In the Roman Catholic church year, Ash Wednesday is neither a dominical nor Marian solemnity (popularly put, not a holy day of obligation), nor is its primary symbol, the imposition of ashes on the head, a sacrament (rather, a sacramental). Yet, as our Pray Tell readership no doubt have, like me, observed over the years, enthusiasm for “getting your ashes” remains strong across wide sectors of US Catholicism, even as annual participation in the sacrament of penance (“going to confession”) continues to plummet to newer all-time lows.
It has long seemed to me that this specimen of “primary theology” (theological prima, in the Schmemann-influenced-school-of-thought) warrants continued description and analysis. The phenomenon served as the case-in-point for the opening plenary address I gave to the annual convention of the College Theology Society a half-decade ago and has figured elsewhere in journal articles and, now, my most recent book.
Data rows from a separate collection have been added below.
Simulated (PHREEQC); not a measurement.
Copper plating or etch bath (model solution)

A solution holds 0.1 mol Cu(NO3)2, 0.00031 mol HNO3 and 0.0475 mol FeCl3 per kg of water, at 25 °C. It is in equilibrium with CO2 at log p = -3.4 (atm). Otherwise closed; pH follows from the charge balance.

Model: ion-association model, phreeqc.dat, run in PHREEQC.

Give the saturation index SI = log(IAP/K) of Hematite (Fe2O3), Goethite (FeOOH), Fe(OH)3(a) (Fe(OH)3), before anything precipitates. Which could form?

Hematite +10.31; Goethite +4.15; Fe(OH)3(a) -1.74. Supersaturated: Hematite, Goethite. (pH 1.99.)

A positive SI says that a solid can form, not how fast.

But yesterday, Ash Wednesday 2022, I gratefully benefited from invitations to address the topic more widely.
America magazine yesterday published my commentary on the topic as the latest installment of their Faith and Reason series, “Why so many Catholics want to get their ashes–even if they rarely go to Mass.”
And I am currently on the campus of the University of Notre Dame, to serve on a panel during the Accountability, Trust, and Healing conference, now underway. But first, yesterday, I had the privilege of preaching at their Theology Department’s ecumenical Ash Wednesday service, followed by giving the lecture, “Ash Wednesday, Ecumenism, and Catholic Identity,” to a symposium of the Liturgical Studies faculty and graduate students.
As I describe and analyze in my America piece, various ritual forms of Ash Wednesday continue to develop and proliferate in Anglo-Catholic, Lutheran, Protestant, and other Christian groups, including the Ashes to Go, Glitter Ash Wednesday and Glitter+Ashes movements.
Certainly, these phenomena together contribute fresh evidence (case studies, if you will) for how inscribing or placing symbols directly on bodies (wedding rings , tattoos, baptismal water, chrism or oil of the sick, ashes) comprise profound performances of personal and group identity formation.